19 groups get $780,000 in Knight Arts funding

Three rounds of Knight Arts Challenge grants have helped Philly cultural organizations create new programs and bring art to broader audiences. Now the Knight Foundation announced $780,000 in new funding to 19 Philly artists and groups, largely toward previous challenge-grant winners looking to scale up projects or try something new.

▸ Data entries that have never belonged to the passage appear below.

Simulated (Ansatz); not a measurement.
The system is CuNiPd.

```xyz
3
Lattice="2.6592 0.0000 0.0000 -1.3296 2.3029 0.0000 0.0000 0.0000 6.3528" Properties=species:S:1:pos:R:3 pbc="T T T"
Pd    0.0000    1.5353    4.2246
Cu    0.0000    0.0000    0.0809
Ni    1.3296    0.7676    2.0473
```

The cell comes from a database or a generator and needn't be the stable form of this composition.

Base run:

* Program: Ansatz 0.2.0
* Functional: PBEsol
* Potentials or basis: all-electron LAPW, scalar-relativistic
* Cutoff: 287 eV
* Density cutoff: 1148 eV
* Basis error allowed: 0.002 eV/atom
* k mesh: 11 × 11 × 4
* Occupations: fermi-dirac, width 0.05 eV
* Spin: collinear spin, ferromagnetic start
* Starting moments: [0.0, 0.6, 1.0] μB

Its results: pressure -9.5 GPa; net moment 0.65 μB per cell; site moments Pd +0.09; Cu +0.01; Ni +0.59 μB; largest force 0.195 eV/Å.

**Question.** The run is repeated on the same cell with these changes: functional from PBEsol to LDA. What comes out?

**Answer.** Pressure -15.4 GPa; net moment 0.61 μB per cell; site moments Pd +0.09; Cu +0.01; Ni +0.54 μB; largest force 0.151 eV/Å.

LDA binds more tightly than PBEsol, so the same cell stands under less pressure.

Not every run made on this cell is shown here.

Among these winners are several that promise to turn “everyday moments into artistic experiences.”  Here are five highly public projects we’re excited to experience:

Andy: A Popera

Bearded Ladies Cabaret ($75,000) will create and produce “an interactive, pop-up opera inspired by the life and legacy of Andy Warhol.” While it’s a work in progress there will be pop-up performances in everyday places, like parks. Opera Philadelphia will provide an opera chorus for the show’s run at The Wilma Theater.

Particle Falls

Chemical Heritage Foundation ($60,000) will interpret urban air quality through a public art project by digital media artist Andrea Polli. Polli will create a 60-foot video projection on the façade of The Wilma Theater visualizing real-time air quality data.

psychylustro

Philadelphia Mural Arts Advocates ($50,000) will go towards the huge site-specific installation at seven spots along the Northeast Corridor railroad tracks in Philadelphia by German artist Katharina Grosse. The splashy artwork is intended to be viewed through window of a moving train. It’s a “real-time landscape painting that explores shifting scale, perspective and the passage of time.”

Subway zoetropes

Sean Stoops ($27,000) will turn subway tunnels into an art canvas. Stoops will install a series of large images, sequenced like a giant flipbook, in Center City subway tunnels, which will use the speed of moving trains to create the illusion of a moving image.

40-hour Open House + Mug Assault

The Clay Studio ($25,000) will hold a 40-hour open house in celebration of its 40th anniversary, including hands-on workshops, demonstrations, and presentations. Twenty artists will create 200 custom coffee mugs, which will be given away to strangers in a “Guerilla Mug Assault.”